From Union to Empire: Essays in the Jeffersonian Tradition (The Foundation for American Education, PO Box 11851, Columbia SC 29211, 2003)

Professor Clyde N. Wilson's latest book, From Union to Empire; Essays in the Jeffersonian Tradition (The Foundation for American Education, PO Box 11851, Columbia SC 29211, 2003), is remarkable in many ways. At one and the same time it is richly variegated and philosophically sound, while its style and form are consistently elegant.

Selected from over 300 articles written between 1969 and 2001, this collection of 74 essays is organized into eight chapters: Agrarian Conservatism, Jeffersonians, The Lost Constitution, Empire, Imperial Irritations, Cons and Neocons, History and Historians, and Restoring the Republic. Wilson's grand symphonic theme, America of the Founders, carries the attentive reader along the labyrinthine paths and broad freeways of today's social and political scene, without slipping into the brambled thicket.
Wilson informs us that just because Thomas Jefferson perceived the plight of the French with sympathy, he was no Jacobin. Jefferson described the Jacobins as ruthless doctrinaires who essayed to rule by means of unrelenting and brutal abstractions.
It is that Jefferson we need and who is our greatest asset against high-handed elites who oppress the people in the name of equality and popular rule. It is that Jefferson who said: "I am for a government rigorously frugal and simple." "Were we directed from Washington when to sow, and when to reap, we should soon want bread." "There is a natural aristocracy among men. The grounds of this are virtue and talent." "I am not among those who fear the people. They, not the rich, are our dependence for continued freedom. And to preserve their independence, we must not let our rulers load us with perpetual debt. We must make our election between economy and liberty, or profusion and servitude." (Emphasis in original.)

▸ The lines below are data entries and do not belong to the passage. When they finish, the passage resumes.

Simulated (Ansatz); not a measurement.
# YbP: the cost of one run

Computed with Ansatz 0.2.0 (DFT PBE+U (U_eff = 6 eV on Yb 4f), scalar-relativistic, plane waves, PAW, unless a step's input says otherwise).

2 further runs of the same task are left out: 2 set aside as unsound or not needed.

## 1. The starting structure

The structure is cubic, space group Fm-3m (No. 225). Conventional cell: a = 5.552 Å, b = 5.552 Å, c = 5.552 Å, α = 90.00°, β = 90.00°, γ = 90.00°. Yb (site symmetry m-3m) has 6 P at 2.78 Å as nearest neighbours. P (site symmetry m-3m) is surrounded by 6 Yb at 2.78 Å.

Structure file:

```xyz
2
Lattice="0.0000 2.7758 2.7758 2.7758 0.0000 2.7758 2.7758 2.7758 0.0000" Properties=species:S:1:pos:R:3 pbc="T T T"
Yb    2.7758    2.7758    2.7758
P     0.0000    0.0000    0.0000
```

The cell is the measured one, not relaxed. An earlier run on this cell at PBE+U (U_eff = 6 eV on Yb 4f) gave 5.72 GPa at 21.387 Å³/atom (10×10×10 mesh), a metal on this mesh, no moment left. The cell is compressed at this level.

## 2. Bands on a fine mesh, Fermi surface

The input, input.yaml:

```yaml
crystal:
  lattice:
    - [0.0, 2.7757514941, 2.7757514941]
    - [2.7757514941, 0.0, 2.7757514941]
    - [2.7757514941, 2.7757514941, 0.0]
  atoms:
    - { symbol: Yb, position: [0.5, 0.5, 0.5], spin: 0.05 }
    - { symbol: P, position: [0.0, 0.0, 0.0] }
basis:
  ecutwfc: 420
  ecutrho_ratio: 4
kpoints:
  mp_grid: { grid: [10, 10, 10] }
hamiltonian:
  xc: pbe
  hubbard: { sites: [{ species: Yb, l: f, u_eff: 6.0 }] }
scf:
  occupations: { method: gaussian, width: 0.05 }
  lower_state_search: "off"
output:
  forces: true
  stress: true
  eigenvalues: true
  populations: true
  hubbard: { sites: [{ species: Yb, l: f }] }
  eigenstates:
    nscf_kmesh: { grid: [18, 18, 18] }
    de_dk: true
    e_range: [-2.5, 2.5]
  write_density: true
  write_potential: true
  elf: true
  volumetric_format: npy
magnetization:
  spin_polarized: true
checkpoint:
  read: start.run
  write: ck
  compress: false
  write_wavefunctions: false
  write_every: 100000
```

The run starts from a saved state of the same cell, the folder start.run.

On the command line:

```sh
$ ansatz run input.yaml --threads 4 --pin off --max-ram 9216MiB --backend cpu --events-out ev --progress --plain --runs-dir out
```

This language is eminently applicable to today's problems, and Professor Wilson covers them all. He observes: "In my opinion there are, out there in the hinterlands, millions of us waiting for a reassertion of the 'Principles of 1798' and for another 'Revolution of 1800.' But alas, we wait in vain for another Jefferson to lead."

The variety of subjects in From Union to Empire will satisfy the most demanding. Biting analyses such as "Why They Hate Jefferson" abound, along with telling vignettes on George Wallace, William Faulkner, Edmund Burke, St. George Tucker, Lani Guinier, Russell Kirk, Pat Buchanan, to mention a few - and not to mention "Five Minutes with Governor Bush."

Professor Wilson includes numerous reviews of books and movies. He analyzes the breadth, length and depth of their impact on modern people who respirate and walk around and vote - all without ever reading a book -- though they do go to movies. Some of the movies Wilson reviews are Go tell the Spartans (1978), Saigon: Year of the Cat (1983), and Wake Island (1942), which he describes as:

…a propaganda film and a very good one. It shows Americans coming together to sacrifice their lives for their country… because it is, under the circumstances, the right thing to do. There is not a word about saving the world for democracy, nor a single glowing tribute to Eleanor Roosevelt's wonderful plans for postwar reconstruction; not even much about Mother, Apple Pie, and The Girl I left Behind. Instead there is something approaching the high mode of Western epic-courageously facing unavoidable fate.

A key essay in the "Lost Constitution" chapter begins by quoting Allen Tate:

I am convinced 'twas Calhoun who divined
How the great western star's last race would run.

Professor Wilson elaborates:

My subject is our lost and stolen heritage of states rights…. Federalism implies states' rights, and states' rights imply a right of secession. The cause of states' rights is the cause of liberty; they rise or fall together. If we had been able to maintain the real union of sovereign states founded by our forefathers, then they would not be, could not be, the imperial central state that we suffer under today…. A people's culture may be changed by imperial edict to reflect a trumped-up multiculturalism (a sure sign of an empire), or their religion persecuted… violating one of the essential rules of republicanism, that the laws be equal to all…. The republican right of self-government and the right of self-determination both necessarily incorporate the right of secession….

You would think long and hard about even marriage, for instance, if you could not secede; and you would hesitate to form any incorporation that could not be dissolved. Any time you can't get out, you are virtually imprisoned.

Professor Wilson continues:

Government is legitimate in just so far as it rests upon consent, that is, the people accede to the government. The opposite of accede is secede - the withdrawal of consent. The right to self-government rests on the right to withdraw consent from an oppressive government. That is the only really effective restriction on power, in the final analysis. (Emphasis supplied.)

There is only one requirement I would impose on you in perusing this volume. You must read "The Lincoln War Crimes Trial: A History Lesson" first. After completing it, if you should have correctly anticipated the outcome of this lesson, please let me know, and I will send you a Battle Flag. I predict I will have no takers.

The charm of this collection of magisterial essays is that it is a well-tended vineyard. In strolling about, should you pause and rest awhile, reclining on your back with your mouth open, I promise a fully ripened voluptuous fruit will fall into your grateful orifice, and you will be healthier, wealthier, and wiser than ever before.